Here are some trends dealing with appliances in 2013:
· Apple TV set and the future of TV. We could have lumped this one in either the Battle for the Living Room or streaming video content. However, given everyone’s fascination with what Apple is doing, we expect to see continued speculation of how Apple plans to disrupt the TV-viewing experience through plans for a possible Apple TV set, and the implications from a programming and TV set-manufacturing perspective. Despite Apple’s persistent denials that it is not developing its own TV set, we expect to see more articles about Apple’s effort into redesigning a TV set for how we watch today.
· Automated home and smart appliances. As smart appliances and devices like Internet-connected refrigerators and ovens become available, expect more media coverage about them. A problem for smart appliance manufacturers is that people tend to hold onto refrigerators for a long time so what seems smart today won’t feel so smart a decade from now. Appliance makers will need to find ways to make the displays and the software running the smart appliances to be easily upgradeable. Another challenge: The lack of interoperability – the ability for one smart device to be able to communicate effectively with another smart appliance. If you buy one brand of toaster, will it be able to “talk” with your refrigerator? If they can’t, you basically have a Kitchen of Babel. Appliance manufacturers will need to make sure their appliances can talk to each other (and not just to the apps on your smartphone).

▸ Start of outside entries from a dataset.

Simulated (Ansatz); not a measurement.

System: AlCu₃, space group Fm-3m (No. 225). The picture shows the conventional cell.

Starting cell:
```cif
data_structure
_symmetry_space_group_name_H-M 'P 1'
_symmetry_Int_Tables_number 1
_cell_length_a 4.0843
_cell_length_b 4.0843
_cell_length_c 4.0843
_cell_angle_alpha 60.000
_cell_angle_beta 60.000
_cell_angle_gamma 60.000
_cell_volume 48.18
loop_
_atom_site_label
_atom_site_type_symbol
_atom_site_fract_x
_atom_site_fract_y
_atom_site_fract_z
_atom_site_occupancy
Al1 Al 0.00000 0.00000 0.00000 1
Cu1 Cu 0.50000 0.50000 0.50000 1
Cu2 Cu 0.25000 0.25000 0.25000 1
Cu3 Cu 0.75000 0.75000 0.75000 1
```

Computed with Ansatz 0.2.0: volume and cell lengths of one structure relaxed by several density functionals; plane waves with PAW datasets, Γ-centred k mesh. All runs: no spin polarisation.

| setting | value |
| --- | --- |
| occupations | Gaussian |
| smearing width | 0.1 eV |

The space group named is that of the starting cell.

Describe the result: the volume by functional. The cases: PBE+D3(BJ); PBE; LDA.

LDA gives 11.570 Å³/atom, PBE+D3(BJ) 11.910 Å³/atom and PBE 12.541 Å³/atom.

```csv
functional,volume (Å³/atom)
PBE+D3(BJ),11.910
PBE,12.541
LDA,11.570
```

· 3D printers: Not yet ready for prime time. 2013 will be the year in which the media proclaims the arrival of 3D printers — which can make three-dimensional solid copies from an original item. The technology enabling 3D printers has matured significantly but it still seems somewhat of an early adopter item. If people have problems with paper jams in regular printers, just imagine the potential problems with 3D printers. We think that obstacles to purchasing 3D printers, for most households, include limited use for most households, the learning curve on how to use it, costs of the necessary supplies to create 3D replicas, and the need for technical support. We do expect that media and blogger coverage of 3D printers will focus on how cool it is, and that the business press will look at the implications for U.S. manufacturing.